Filtering rows in R Programming - Time & Space Complexity
When we filter rows in a data table, we want to know how the time to do this changes as the table gets bigger.
We ask: How does the work grow when there are more rows to check?
Analyze the time complexity of the following code snippet.
# Filter rows where value is greater than 10
filtered_data <- data[data$value > 10, ]
This code checks each row in the data frame and keeps only those with a value greater than 10.
- Primary operation: Checking each row's value to see if it is greater than 10.
- How many times: Once for every row in the data frame.
As the number of rows grows, the number of checks grows the same way.
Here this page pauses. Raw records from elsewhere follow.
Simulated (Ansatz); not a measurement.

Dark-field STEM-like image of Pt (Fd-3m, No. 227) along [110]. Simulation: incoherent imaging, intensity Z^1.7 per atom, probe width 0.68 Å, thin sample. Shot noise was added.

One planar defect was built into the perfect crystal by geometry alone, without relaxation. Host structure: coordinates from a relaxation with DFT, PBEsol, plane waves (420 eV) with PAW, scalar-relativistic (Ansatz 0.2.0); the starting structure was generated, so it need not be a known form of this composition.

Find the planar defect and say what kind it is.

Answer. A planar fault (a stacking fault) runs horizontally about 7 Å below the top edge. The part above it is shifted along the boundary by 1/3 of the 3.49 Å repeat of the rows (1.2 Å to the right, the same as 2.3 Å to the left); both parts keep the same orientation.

| Input Size (n) | Approx. Operations |
|---|---|
| 10 | 10 checks |
| 100 | 100 checks |
| 1000 | 1000 checks |
Pattern observation: The work grows directly with the number of rows; doubling rows doubles the work.
Time Complexity: O(n)
This means the time to filter grows in a straight line with the number of rows.
[X] Wrong: "Filtering only a few rows means the operation is very fast no matter the data size."
[OK] Correct: Even if few rows match, the code still checks every row once, so time depends on total rows.
Understanding how filtering scales helps you write efficient data code and explain your choices clearly.
"What if we used a pre-sorted data frame and stopped checking once values were too small? How would the time complexity change?"